Intel® Fortran Compiler 16.0 User and Reference Guide
Arrays are sequences of elements. Each element of an actual array is associated with the element of the dummy array that has the same position in array element order.
If the dummy argument is an explicit-shape or assumed-size array, the size of the dummy argument array must not exceed the size of the actual argument array.
The type and kind parameters of an explicit-shape or assumed-size dummy argument must match the type and kind parameters of the actual argument, but their ranks need not match.
If the dummy argument is an assumed-shape array, the size of the dummy argument array is equal to the size of the actual argument array. The associated actual argument must not be an assumed-size array or a scalar (including a designator for an array element or an array element substring).

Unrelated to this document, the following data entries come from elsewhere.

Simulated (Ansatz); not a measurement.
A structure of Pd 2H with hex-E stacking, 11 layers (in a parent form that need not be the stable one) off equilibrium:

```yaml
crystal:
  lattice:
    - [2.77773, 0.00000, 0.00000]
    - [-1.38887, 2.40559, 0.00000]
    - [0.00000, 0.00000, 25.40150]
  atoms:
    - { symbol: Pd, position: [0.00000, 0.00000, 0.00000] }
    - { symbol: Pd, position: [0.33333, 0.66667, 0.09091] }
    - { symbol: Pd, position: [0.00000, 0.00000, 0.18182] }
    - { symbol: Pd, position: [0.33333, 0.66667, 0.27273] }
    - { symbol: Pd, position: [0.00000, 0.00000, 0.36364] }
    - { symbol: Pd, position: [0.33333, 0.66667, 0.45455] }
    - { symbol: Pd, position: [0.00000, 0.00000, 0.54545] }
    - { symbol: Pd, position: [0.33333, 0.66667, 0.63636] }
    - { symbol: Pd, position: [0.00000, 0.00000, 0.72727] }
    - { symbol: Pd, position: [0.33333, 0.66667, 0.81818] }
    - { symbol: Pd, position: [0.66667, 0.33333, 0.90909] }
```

If the actual argument is an array section with a vector subscript, the associated dummy argument must not be defined and it must not have the INTENT (OUT), INTENT (INOUT), VOLATILE, or ASYNCHRONOUS attribute.
If an actual argument is an array section or an assumed-shape array, and the corresponding dummy argument has either the VOLATILE or ASYNCHRONOUS attribute, that dummy argument must be an assumed-shape array.
If an actual argument is a pointer array, and the corresponding dummy argument has either the VOLATILE or ASYNCHRONOUS attribute, that dummy argument must be an assumed-shape array or a pointer array.
The declaration of an array used as a dummy argument can specify the lower bound of the array.
If a dummy argument is allocatable, the actual argument must be allocatable and the type parameters and ranks must agree. An example of an allocatable function with allocatable arrays appears in FUNCTION.
Dummy argument arrays declared as assumed-shape, deferred-shape, or pointer arrays require an explicit interface visible to the caller.